Each state needs to determine whether it is necessary to pass an "aggressive driving" statute. States need to look at their existing laws to determine whether its laws can appropriately deter and punish serious violators of traffic laws. Multiple traffic law violations increase crash risk. Law enforcement should reflect the seriousness of that increased risk by convicting the aggressive driver of every violation committed.

While states may need additional aggressive driving laws, an option may be to review the current statutory framework such as the reckless driving statute to see if an amendment may adequately address the problem of careless or negligent driving.

In many states, changes in the point system can be accomplished administratively; in others technical statutory changes may be needed. But in all states the need is for rigorous enforcement of every law violated by aggressive drivers, not major new laws on aggressive driving.

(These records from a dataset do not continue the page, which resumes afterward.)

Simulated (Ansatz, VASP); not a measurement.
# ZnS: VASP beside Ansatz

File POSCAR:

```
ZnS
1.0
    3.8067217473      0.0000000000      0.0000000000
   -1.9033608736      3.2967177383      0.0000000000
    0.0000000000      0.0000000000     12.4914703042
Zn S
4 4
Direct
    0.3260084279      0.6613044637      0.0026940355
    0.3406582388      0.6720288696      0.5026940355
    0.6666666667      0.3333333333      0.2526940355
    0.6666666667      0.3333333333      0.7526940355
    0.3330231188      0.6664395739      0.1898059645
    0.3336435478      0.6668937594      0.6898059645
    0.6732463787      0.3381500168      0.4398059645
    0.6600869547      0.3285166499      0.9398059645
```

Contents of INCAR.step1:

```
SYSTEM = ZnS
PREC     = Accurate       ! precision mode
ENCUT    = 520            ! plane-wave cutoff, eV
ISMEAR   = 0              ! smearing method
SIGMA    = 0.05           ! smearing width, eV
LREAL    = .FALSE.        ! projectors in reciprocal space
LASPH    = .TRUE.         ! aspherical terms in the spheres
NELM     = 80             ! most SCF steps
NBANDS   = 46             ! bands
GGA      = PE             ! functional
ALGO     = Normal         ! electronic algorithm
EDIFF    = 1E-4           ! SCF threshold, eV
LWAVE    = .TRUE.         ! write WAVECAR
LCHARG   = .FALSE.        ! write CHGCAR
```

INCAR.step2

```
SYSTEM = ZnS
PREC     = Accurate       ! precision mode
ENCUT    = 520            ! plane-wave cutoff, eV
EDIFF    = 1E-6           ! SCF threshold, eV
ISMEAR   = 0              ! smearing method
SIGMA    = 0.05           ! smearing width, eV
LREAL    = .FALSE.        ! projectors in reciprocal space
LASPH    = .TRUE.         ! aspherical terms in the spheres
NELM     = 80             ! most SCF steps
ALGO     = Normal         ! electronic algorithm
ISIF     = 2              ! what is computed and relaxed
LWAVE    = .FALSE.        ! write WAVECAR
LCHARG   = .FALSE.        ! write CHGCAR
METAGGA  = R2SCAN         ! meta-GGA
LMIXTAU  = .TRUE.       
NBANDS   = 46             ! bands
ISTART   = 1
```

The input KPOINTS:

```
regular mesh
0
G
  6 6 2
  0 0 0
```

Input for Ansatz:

This process should be addressed by each state on an individualized basis. States might consider the following points when reviewing related statutes and practices:

  • Conviction for an aggressive driving violation should involve a significant number of points and/or a minimum license suspension.
  • Enhanced penalties should accompany repeat violations or those involving serious injury or death.
  • Use of advanced technology for enforcement.
  • Conduct public information and driver’s education programs on aggressive driving, to be taken during pre-license driver education classes and again prior to license reinstatement. Initial driver training programs should include aggressive driving and anger management training.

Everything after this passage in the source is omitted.